So this will make the base for the planner, and all the further information into the particular dates is done on a layer above using a table with the same cell dimensions.

As mentioned, this is an over-engineered solution that wasn’t implemented, but its use of combining linked Excel files, GREP styles and Cell styles may have application for other purposes.

Adding other languages to the Colecandoo scripts

As this site has become more widely known around the world, the issue of localization has been raised. The scripts I’ve written are based on my initial use as an English speaker with the International English version of Adobe InDesign. That’s fine for myself and other anglophones, but there are also times when scripts that are run on different language versions of Adobe InDesign:

  • Have an English user interface or output; or
  • Didn’t work because the script relied on coding that required a code reference based on the English language version of Adobe InDesign.
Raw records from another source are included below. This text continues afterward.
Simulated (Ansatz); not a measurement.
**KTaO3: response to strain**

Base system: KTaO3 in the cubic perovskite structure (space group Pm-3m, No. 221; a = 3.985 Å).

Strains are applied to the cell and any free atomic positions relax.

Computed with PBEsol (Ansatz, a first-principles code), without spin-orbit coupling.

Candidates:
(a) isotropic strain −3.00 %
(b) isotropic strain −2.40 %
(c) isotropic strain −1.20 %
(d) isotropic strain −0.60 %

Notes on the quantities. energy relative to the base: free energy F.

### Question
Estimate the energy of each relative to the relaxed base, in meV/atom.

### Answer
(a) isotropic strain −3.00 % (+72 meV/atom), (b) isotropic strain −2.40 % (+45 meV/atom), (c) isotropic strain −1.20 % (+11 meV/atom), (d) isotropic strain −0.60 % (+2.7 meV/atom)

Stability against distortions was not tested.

To this end, I’ve rectified issues concerning non-functioning scripts based on coding issues. However, translating the scripts into other languages is a task that I cannot undertake on my own as I do not speak other languages besides English, and would never solely rely on automatic translation software or services such as Google Translate.

I’m also aware that some of the scripts on this site gain more traction from countries where English is not the first spoken language, such as the following videos:

Though recently, the stars have somewhat aligned. I was approached to update my wall-planner script so that it could contain German and French user interfaces and outputs. With the assistance from the requester, as well as further assistance that has expanded this to Portuguese as well, this script has been updated.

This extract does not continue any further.